Echoing the last dictatorship, Argentine Justice Minister slams ‘politicization’ at IACHR.

Argentine Justice Minister Germán Garavano criticized the Inter-American Commission on Human Rights (IACHR) after the organization called on member countries to provide financial support in view of the institution’s precarious financial situation.

In a column published yesterday, Garavano criticized the IAHCR’s “weaknesses” and while conceding the organization should be supported, asserted that it should be done so only “as part of a wider human rights policy, without sectoral interests.”

“We can’t deny the positive impacts the IAHCR has had in Latin America since it was created,” Garavano wrote. “Its work on forced disappearances, extrajudicial executions and torture have been relevant. It has also set standards and has collaborated on the development on public policies over freedom of speech and protection of vulnerable groups.”

Garavano, however, argued that “weaknesses” of the IACHR also need to be stressed — weaknesses that, according to him, include delays in legal proceedings, “politicization” of some issues. and what he referred to as the organization’s “double-standards.”

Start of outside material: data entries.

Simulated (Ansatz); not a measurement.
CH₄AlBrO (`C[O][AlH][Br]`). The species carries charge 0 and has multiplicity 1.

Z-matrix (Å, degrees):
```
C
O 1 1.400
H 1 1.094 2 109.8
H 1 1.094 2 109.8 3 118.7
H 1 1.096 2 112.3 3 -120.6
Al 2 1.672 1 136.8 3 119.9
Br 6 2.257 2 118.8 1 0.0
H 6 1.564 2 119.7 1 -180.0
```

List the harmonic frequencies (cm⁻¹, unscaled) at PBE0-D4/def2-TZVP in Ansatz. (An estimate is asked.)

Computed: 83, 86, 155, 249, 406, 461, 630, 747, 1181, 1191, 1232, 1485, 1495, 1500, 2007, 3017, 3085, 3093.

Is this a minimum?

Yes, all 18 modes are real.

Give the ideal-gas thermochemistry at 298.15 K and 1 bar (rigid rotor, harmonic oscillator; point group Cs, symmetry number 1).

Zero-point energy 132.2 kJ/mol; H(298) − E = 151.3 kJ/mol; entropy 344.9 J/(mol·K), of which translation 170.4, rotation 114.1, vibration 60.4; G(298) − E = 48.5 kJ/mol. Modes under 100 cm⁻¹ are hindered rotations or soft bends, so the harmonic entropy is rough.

Like Amnesty International and other leading international human rights watchdogs, the IAHCR has been critical of the right-wing Macri administration for among other things the continued detention without trial of indigenous community organizer Milagro Sala after five months, decrees limiting the right to protest, and a recent bill that would, if passed, criminalize publication by journalists of any personal financial data of Macri officials (many of whom have been implicated in the Panama Papers scandal).

The IAHCR first earned renown in Argentina during its 1979 fact-finding mission commissioned to assess the extent of the massive human rights atrocities that had recently been committed by the dictatorship of Gen. Jorge Videla. The presence of the commission was deeply resented by both the Videla regime and its supporters, which frequently accused the IAHCR of being likewise “politicized.”